The Lords voted by 211 votes to 175, a majority of 36, in favour of the new amendment proposed by Liberal Democrat peer Lord Phillips of Sudbury that would make it voluntary for people applying for passports to register for an ID card until 2011.
The ID cards bill will now go back again to MPs in the House of Commons who will vote on the new amendment later this week. The bill has become a deadlocked battle of parliamentary 'ping-pong' in recent weeks with neither MPs nor peers prepared to back down.
The House of Lords claims the government is introducing "compulsion by stealth" and going back on its election manifesto pledge to introduce ID cards initially on a voluntary basis by forcing people to register for an ID card when they renew their passport from 2008.
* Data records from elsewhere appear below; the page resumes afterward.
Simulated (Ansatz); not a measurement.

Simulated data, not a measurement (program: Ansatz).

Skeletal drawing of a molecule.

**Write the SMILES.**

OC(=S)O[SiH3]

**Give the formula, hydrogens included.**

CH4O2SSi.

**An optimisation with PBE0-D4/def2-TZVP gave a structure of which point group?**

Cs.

Lord Phillips described it as a "citizen's amendment" and said it was "disreputable and dishonest" to pretend compulsory is actually voluntary.
Conservative peer Lord Saatchi hit back at the government's claims that a passport is a voluntary document which people are not forced to hold, saying citizens need to produce a passport when carrying out daily tasks such as applying for bank accounts.
He said: "It's not possible for a British citizen to carry out basic tasks without a passport. No government should be allowed to insult the intelligence of the public in this way."
But Home Office minister Baroness Scotland of Asthal said peers should drop their opposition to the ID cards bill, respect the superiority of the House of Commons and "bow to their mandate".
Home Secretary Charles Clarke has threatened to use the Parliament Act to force the bill through in the next session if the Lords continues its opposition to the bill.